For the second year in a row, the Nebraska Beef Council hosted the Beef Leadership Experience in and around Kearney, January 15-19. Five college students had the opportunity to attend the weeklong experience, where they get to see behind the scenes of the cattle industry in many ways.
Participants this year included Mattison Beattie of Sumner; Ainsley Fischer of Franktown, Colorado; Jaylea Pope of Ravenna; Noah Summers of Gibbon; and Emelia Rourke of Waverly. All attendees are currently college students studying animal science at the University of Nebraska Lincoln.
The Beef Leadership Experience was a great way for students interested in the beef industry to gain a better understanding of all the segments and working parts that go into supplying beef to consumers from pasture to plate. It also allowed the students to learn about the work of the Beef Checkoff from nutrition education, advertising, promotion and beef research.

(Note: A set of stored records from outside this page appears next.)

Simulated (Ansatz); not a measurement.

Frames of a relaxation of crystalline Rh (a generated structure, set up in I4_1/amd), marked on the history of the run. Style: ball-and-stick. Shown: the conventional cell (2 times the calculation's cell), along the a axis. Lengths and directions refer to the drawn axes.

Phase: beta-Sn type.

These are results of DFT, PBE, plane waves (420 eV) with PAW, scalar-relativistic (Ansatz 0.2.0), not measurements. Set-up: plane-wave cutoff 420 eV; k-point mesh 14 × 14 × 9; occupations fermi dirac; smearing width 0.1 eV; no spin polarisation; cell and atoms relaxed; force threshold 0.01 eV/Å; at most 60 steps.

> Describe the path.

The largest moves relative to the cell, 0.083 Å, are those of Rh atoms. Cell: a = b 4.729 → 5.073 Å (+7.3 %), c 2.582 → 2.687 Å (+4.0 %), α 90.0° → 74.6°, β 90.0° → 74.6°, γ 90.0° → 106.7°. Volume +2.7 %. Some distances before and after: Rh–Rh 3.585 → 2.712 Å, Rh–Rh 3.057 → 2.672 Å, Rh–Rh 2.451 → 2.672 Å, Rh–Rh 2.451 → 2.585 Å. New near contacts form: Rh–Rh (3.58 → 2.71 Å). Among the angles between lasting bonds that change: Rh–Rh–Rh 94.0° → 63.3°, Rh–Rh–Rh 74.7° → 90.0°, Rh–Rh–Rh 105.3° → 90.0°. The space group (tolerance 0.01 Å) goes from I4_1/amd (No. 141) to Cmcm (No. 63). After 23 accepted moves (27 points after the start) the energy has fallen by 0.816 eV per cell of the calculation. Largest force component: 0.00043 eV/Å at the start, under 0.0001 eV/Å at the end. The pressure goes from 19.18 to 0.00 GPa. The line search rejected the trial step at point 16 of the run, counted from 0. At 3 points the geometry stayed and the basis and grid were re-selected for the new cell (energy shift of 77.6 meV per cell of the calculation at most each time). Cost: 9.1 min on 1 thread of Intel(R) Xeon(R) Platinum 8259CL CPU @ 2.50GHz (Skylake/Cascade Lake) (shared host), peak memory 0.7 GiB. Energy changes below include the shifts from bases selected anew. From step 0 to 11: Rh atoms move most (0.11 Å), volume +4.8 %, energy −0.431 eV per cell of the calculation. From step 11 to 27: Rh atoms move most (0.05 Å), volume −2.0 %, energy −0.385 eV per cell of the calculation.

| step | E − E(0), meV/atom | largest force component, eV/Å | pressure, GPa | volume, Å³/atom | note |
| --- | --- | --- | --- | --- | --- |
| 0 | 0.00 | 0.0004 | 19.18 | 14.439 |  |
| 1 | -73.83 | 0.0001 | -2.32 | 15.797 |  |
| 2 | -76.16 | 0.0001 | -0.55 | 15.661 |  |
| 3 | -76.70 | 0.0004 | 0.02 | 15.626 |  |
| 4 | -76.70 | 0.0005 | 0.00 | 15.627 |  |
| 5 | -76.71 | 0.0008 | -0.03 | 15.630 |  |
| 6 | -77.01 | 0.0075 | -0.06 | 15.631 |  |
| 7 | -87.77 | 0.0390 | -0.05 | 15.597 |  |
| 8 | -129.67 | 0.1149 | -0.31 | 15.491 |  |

Mattison Beattie reflected on how practical the experience was for her.
“This was one on my favorite industry experiences,” said Beattie. “We gained a load of useful knowledge and were able to build strong relationships with fellow students, industry leaders and the Beef Council staff.”
Since much of the work within the industry is done behind the scenes, this opportunity allowed the students to experience first-hand how a feedlot operates, the process at a packing plant, the beef product distribution logistics, and how consumers purchase beef at a grocery store. Having a broader understanding of the entire beef supply chain will hopefully help the students be better prepared for their future careers.
Nebraska Beef Council Director of Nutrition and Education Mitch Rippe helped with consumer information and shopping for a beef-based meal that the students prepared themselves. Rippe said this year’s group of students was great to work with.
“Students were surprised and impressed by the back-end of things that they were never really aware of before,” said Rippe. “They leaned in heavily to the Ag advocacy standpoint and enjoyed listening to Jesse Fulton about BQA and Chandler Mulvaney at NCBA (a contractor to the Nebraska Beef Council).”
The Beef Leadership Experience is also a way that the industry is preparing for the future. The need for volunteers to fill leadership roles continues to increase as many beef producers are approaching retirement. Whether the students want to go back to the ranch, work within the supply chain, or become advocates and communication specialists, it’s essential that they be involved in the organizations that protect and pave the future for the industry.